Farewell, Helen Henny and Mr. Munch. After 40 years in show business, Chuck E. Cheese’s famed animatronic band is being shooed off stage.
In hopes of keeping the attention of the modern child, the family restaurant chain is updating the in-store experience in seven southwestern locations by nixing the robotic musical performers, reports CBS. Beginning in San Antonio and Kansas City, Miss., locations, the robots will be replaced by a centralized dance floors where kids can shimmy and shake with live-action costumed characters.

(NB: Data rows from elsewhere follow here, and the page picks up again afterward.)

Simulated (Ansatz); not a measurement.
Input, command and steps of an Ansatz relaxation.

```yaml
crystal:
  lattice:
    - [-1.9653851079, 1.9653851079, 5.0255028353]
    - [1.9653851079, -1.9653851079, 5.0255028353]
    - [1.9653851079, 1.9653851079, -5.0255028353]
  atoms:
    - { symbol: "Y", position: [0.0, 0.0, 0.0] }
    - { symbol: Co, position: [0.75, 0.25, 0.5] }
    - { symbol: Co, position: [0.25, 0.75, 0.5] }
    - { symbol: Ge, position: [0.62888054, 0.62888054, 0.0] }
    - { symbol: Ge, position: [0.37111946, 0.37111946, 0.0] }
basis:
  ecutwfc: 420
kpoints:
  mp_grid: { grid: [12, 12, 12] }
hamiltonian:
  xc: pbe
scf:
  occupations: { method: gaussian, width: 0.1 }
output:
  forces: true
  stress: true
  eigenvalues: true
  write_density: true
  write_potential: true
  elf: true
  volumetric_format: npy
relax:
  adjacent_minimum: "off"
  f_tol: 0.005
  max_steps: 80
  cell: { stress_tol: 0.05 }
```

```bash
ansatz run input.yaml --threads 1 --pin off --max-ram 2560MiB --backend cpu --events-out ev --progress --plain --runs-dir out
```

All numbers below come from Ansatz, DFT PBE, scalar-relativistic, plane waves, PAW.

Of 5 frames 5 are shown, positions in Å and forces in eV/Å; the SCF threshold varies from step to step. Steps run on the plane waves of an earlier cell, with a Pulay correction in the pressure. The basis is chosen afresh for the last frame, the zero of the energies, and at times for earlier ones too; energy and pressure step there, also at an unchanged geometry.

"Our animatronics are certainly legendary and they bring up fond childhood memories for millions of adults and fans across the country," said CEC Entertainment chief executive Tom Leverton. "As we move forward, we believe our live Chuck E. experience provides the best entertainment value for kids, who have higher expectations of realism and special effects," he added.
Founded in 1977, Chuck E. Cheese has 512 corporate owned locations in the U.S. as well as 58 locations in 13 countries and territories.
“The bottom line is that the animatronics they created decades ago were really cool and fun for that time. But kids today are living on their mobile phones, so this is probably pretty boring to them,” said Phil Lempert, a Santa Monica-based expert on consumer behavior and marketing trends, to the Press Enterprise. “It’s something their grandfather would like,” he added.
Leverton said that there’s a "strong hypothesis" that the animatronics will soon be replaced by live performers across all locations.
As the restaurant changes its tune, this change will be harder for some to swallow than others. Musician Father John Misty took to Facebook to voice his sadness with a eulogy for the band.
"This man introduced me to music," wrote Father John Misty in reference to the Chuck E. Cheese mascot himself. "Though the world may have moved on, the music remains. Goodbye Chuck Entertainment Cheese."
This departure isn’t the only modernization that Chuck E. Cheese has recently made across select locations. From a toned-down interior color scheme with brighter lighting and sleeker furniture, as well as a revamped menu featuring gluten-free and thin-crust pizza, the restaurant hopes to make the kid-friendly restaurant more inviting to adults.
"We are trying to make sure while we are focused on being a kid business, mom and dad will have a great experience," Leverton said.